In 2019, I had enough W-2 income to raise AGI high enough that the 30% limitation was not an issue. In the future, I could also do Roth conversions to boost AGI and allow for the donation of more appreciated assets.
An additional consideration is the child tax credit, which for me as a married man with two children under 17, phases out from $4,000 to zero over a MAGI of $400,000 to $480,000.
The Sec. 199A Qualified Business Income (QBI) deduction introduces yet another wrinkle. With taxable income under $321,400, it’s pretty straightforward. The deduction will be 20% of QBI. That is, unless my taxable income is lower than my QBI (which it will be due to the huge itemized deductions from the six-figure donation).

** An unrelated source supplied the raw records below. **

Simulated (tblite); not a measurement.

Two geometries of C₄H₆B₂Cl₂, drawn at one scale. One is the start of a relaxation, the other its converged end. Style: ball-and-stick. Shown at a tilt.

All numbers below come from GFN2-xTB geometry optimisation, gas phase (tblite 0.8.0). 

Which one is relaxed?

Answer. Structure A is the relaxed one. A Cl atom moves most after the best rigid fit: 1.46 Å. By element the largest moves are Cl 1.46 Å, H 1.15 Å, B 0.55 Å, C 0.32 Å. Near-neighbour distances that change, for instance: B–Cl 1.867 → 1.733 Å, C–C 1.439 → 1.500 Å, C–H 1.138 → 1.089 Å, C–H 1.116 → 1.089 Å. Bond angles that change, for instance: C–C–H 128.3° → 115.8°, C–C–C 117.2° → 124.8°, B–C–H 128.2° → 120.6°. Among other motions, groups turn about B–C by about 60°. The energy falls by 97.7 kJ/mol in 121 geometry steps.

In the case of taxable income being smaller than QBI, the Sec. 199A deduction will be 20% of taxable income (rather than 20% of QBI).
I figured out rather late in the game that I could convert my entire individual 401(k) balance to Roth in the 24% federal income tax bracket. Doing so would raise my taxable income to as much or more than my QBI, effectively increasing my Sec. 199A deduction. It would also allow me to donate another $30,000 or so in appreciated assets.
If ETrade gets its act together and approves the application I submitted in time, I will go ahead and make those two moves on Monday or Tuesday before the closing bell.
You can see where a spreadsheet could come in handy. I built one that makes sense for me, but it wouldn’t necessarily make sense for others. Next year, a few weeks earlier than now, I’ll write up a full post on year-end tax planning. It might be impossible to create a universal spreadsheet, but I could share mine and talk through the steps of creating it.
You can see a preview of what my current spreadsheet looks like without the numbers. Note the sheet does not calculate the Total Tax due. I use an online calculator like TurboTax Taxcaster for that and the state tax is pretty straightforward, particularly in Michigan where it’s a flat 4.25%.
The labels aren’t perfect, but it gets the job done. “Close enough for government work,” as they say. So much for simplifying the tax code.
If you have any ability to manipulate your final taxable income via itemized deductions or Roth conversions, there are two business days left in 2019 in which to do so. Use them wisely.
When I started thinking about retiring early, I had “2020 vision” as in I thought that might be the year I start living my next life. I got ants in my pants and finished things up a few months early.
I hope you’ve all enjoyed the holiday season. We had three wonderful holiday celebrations in the last week and put well over 1,200 miles on the Armada.
We asked for fewer gifts that could not be consumed, and we predictably came home with a lot of consumables. We’ve got some serious eating and drinking to do if we want to burn through our take before we leave for Spain a week from Tuesday, but I imagine most of it will keep.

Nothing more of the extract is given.